When you combine the depth of field limitations of medium format with the 50R’s slow autofocus, the result is going to be a lot of missed shots. My best attempts at overcoming the 50R’s limitations included setting the autofocus to continuous and the burst rate to its three frames per second maximum and then throwing out 80 percent of the shots I took.

All of that said, when I did nail a shot on the 50R, the image captured was tremendous. Fujifilm uses the same color processing on the GFX line of cameras as its X-series models, and it’s renowned for lovely colors and flexible film “simulations.” The falloff from in-focus to out-of-focus areas is lovely, and the dynamic range is just stunning. The high resolution provides seemingly endless cropping options. The amount of editing flexibility and latitude available, even in JPEG images, is incredible. There’s just so much information being captured. There’s a specific “look” to medium format images that can’t be matched by smaller formats, and it’s something that many photographers lust after.

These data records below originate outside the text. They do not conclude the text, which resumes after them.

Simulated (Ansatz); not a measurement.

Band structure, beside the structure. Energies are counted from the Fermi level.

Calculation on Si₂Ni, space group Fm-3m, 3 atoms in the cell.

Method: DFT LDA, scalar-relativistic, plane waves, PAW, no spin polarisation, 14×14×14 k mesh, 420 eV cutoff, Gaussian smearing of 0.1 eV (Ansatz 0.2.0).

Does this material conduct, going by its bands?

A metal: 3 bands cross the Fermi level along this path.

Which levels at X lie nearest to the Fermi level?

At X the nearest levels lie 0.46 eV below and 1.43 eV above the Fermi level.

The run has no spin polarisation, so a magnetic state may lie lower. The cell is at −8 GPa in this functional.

Still, the image quality from the 50R is no different than what you get from the GFX 50S, so the 50R doesn’t really move the chains. This sensor, while still impressive, is showing its age, and it’ll be nice to see what the next generation of medium format sensors are capable of.

That makes the 50R a bit disappointing if you were hoping to use it as a medium format camera on the go. It still performs its best in slow, deliberate environments, such as in a studio or on a landscape photographer’s tripod. Despite it ­looking­ like an incredible street camera, the reality is it’s not much different from every other medium format camera currently available. But hey, at least it’s less expensive.